Nick Somers, a Stevens Point, Wis., potato grower (left), shares a laugh with Ben Kudwa after Kudwa received the Potato Man for All Seasons Award.
Nick Somers, a Stevens Point, Wis., potato grower (left), shares a laugh with Ben Kudwa after Kudwa received the Potato Man for All Seasons Award.

LAS VEGAS — Ben Kudwa, who retired in 2012 after spending 25 years at the helm of the Michigan Potato Industry Commission, DeWitt, was honored for his decades of industry leadership at the National Potato Council’s awards banquet, Jan. 11, in Las Vegas.

Packer staff writer Vicky Boyd presented Kudwa with the Potato Man for All Seasons award, which recognizes a leader who has spent his or her lifetime bettering the industry. It is sponsored by The Packer and in conjunction with the NPC.

In their award nominations, several colleagues from potato-growing regions nationwide noted Kudwa’s quiet leadership style, his unmatched integrity and his ability to bring differing viewpoints together.

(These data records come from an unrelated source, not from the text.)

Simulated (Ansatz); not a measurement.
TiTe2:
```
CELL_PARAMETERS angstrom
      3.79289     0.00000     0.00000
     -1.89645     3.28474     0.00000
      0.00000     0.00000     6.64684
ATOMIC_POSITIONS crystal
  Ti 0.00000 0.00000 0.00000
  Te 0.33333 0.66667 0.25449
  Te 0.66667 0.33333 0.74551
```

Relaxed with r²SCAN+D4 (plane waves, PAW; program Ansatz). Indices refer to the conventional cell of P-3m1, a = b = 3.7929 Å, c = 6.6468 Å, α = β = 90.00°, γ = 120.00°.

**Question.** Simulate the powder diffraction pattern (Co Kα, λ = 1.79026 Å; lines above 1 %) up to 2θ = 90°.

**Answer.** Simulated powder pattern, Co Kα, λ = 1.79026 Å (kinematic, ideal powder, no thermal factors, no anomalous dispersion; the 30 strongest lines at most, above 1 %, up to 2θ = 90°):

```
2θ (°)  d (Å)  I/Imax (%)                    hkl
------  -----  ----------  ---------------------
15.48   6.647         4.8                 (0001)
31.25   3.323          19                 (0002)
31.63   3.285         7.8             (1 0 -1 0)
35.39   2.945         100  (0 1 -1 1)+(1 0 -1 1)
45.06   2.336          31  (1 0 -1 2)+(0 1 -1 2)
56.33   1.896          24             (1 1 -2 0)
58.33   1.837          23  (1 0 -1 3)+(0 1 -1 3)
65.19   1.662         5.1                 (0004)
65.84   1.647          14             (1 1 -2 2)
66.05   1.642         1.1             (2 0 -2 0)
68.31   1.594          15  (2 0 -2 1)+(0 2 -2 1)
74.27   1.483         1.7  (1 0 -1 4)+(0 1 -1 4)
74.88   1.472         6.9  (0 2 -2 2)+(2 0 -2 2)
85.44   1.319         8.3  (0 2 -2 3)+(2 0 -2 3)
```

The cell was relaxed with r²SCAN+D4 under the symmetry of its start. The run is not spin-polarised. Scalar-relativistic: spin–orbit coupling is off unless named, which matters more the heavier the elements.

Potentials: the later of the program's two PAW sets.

“He’s given a lot to the industry, and he’s committed to it,” one colleague said. “He’s one of those guys who kind of just soldiers on every single day.”

A counterpart in the Northeast wrote of the long-term professional relationship the two had built over the years.

“Ben is a unique individual who operates with a strong, thoughtful, effective approach,” she wrote. “He listens, learns, contributes and takes action. I have witnessed his flawless ability to bring dissenting opinions together for the common good.”

Kudwa was hired as executive director of the commission in 1986, the same year devastating floods hit Michigan’s potato growers. A year later, Ore Ida closed its processing plant in Greenville.

About the same time, a new chipping variety was released, and Kudwa worked with Michigan State University potato specialist Dick Chase and growers to set up buyers’ tours of research plots and farms, according to one nomination.

Later, Kudwa secured funding for research trials looking at long-term storability of different chipping varieties.

“Growers and buyers have forged a cooperative relationship that focuses on the end consumer,” one nominator wrote. “From being a minor player in the chip sector a quarter century ago, the Michigan potato industry now has nearly three-quarters of its acreage in high-revenue chipping varieties.”

The Michigan state potato industry today has an annual farmgate value of $176 million compared to just $65 million in 1986, and many nominations credited Kudwa for much of that growth.

Several colleagues wrote about his efforts to secure funding for potato research projects and positions at Michigan State University, his high regard among regulators and legislators, and his leadership roles with other commodity groups.

“He has found common issues of self-interest among diverse forms of agricultural production and pulled together cadres of like-minded leaders to help move all those sectors forward,” a colleague from a neighboring state wrote.

In addition to being executive director of the commission, Kudwa also served as executive director of the Michigan Potato Management Board and legislative director of the Potato Growers of Michigan.